Task

In this project, you’re given a text file with chess tournament results where the information has some structure. Your job is to create an R Markdown file that generates a .CSV file (that could for example be imported into a SQL database) with the following information for all of the players:Player’s Name, Player’s State, Total Number of Points, Player’s Pre-Rating, and Average Pre Chess Rating of OpponentsFor the first player, the information would be:Gary Hua, ON, 6.0, 1794, 16051605 was calculated by using the pre-tournament opponents’ ratings of 1436, 1563, 1600, 1610, 1649, 1663, 1716, and dividing by the total number of games played. If you have questions about the meaning of the data or the results, please post them on the discussion forum. Data science, like chess, is a game of back and forth… The chess rating system (invented by a Minnesota statistician named Arpad Elo) has been used in many other contexts, including assessing relative strength of employment candidates by human resource departments.You may substitute another text file (or set of text files, or data scraped from web pages) of similar or greater complexity, and create your own assignment and solution. You may work in a small team. All of your code should be in an R markdown file (and published to rpubs.com); with your data accessible for the person running the script.

Loading Text File

First we will load the data and also remove the first 4 rows of the dataset since they are not neccessary

chess = read.table(url("https://raw.githubusercontent.com/xvicxpx/Data607/main/Project%201/tournamentinfo.txt"), skip = 4, sep=",")
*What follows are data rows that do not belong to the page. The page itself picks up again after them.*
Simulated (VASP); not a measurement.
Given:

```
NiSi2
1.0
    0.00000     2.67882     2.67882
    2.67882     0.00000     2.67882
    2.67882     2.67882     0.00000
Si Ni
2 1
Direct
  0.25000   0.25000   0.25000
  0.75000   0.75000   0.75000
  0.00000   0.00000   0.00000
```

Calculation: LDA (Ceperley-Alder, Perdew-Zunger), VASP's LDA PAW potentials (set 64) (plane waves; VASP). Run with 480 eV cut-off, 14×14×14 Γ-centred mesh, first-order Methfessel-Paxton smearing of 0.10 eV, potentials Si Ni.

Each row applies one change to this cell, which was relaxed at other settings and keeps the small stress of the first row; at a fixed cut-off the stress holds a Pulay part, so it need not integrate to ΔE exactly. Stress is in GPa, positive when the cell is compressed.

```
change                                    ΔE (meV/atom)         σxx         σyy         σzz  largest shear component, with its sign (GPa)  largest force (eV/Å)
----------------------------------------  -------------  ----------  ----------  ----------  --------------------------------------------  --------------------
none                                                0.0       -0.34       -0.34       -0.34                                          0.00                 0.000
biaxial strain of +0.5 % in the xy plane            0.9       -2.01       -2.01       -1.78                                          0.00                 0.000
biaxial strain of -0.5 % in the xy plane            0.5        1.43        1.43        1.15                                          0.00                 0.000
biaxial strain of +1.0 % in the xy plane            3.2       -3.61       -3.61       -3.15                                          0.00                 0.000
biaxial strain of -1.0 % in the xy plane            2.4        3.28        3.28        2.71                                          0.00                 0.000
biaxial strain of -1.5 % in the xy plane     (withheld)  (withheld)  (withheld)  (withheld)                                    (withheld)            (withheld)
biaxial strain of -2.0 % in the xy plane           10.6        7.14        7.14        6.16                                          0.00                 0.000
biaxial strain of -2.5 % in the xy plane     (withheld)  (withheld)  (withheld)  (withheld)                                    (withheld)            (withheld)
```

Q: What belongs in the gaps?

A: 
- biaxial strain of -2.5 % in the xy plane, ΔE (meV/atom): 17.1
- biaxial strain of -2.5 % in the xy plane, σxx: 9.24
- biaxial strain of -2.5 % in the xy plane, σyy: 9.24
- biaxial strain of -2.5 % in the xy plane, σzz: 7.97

Extracting first row of data

We know that the players information is stored in every two rows. We will work one row at a time extracting the information first the players name. Extracting the persons name will also allow access to the Total points and who the player was up against

id = c()
name = c()
tot_num_points = c()
r1 = c()
r2 = c()
r3 = c()
r4 = c()
r5 = c()
r6 = c()
r7 = c()

chess_substr = function(str){
  return(strtoi(substr(str, 4, 5)))
}


for(x in seq(from=1, to=nrow(chess), by=3))
{
  row = unlist(strsplit(chess[x,], "|", fix=TRUE))
  id = c(id, trimws(row[1]))
  name = c(name, trimws(row[2]))
  tot_num_points = c(tot_num_points, as.double(trimws(row[3])))
  r1 = c(r1, chess_substr(row[4]))
  r2 = c(r2, chess_substr(row[5]))
  r3 = c(r3, chess_substr(row[6]))
  r4 = c(r4, chess_substr(row[7]))
  r5 = c(r5, chess_substr(row[8]))
  r6 = c(r6, chess_substr(row[9]))
  r7 = c(r7, chess_substr(row[10]))
  
  # print(chess[x,])
}

r1 = as.character(r1)
r2 = as.character(r2)
r3 = as.character(r3)
r4 = as.character(r4)
r5 = as.character(r5)
r6 = as.character(r6)
r7 = as.character(r7)

Extracting second row of data

Now that we extracted the first row of data now we also need to extract the second row of data. The second row of data includes players state and the players pre-rating

library(stringr)

player_state = c()
player_pre_rating = c()

for(x in seq(from=2, to=nrow(chess), by=3))
{
  row = unlist(strsplit(chess[x,], "|", fix=TRUE))
  player_state = c(player_state, trimws(row[1]))
  
  rating = str_extract(str_replace_all(row[2], " ", ""), "R:\\d{3,4}")
  
  player_pre_rating = c(player_pre_rating, as.numeric(substr(rating, 3, nchar(rating))))
  
  # print(chess[x,])
}

Combining the Vectors into a dataframe

Now that we have all the data inside a vector we can join everything into a dataframe and start to do calculations with the dataframe

chess_table = data.frame(id, name, player_state, tot_num_points, player_pre_rating, r1, r2, r3, r4, r5, r6, r7)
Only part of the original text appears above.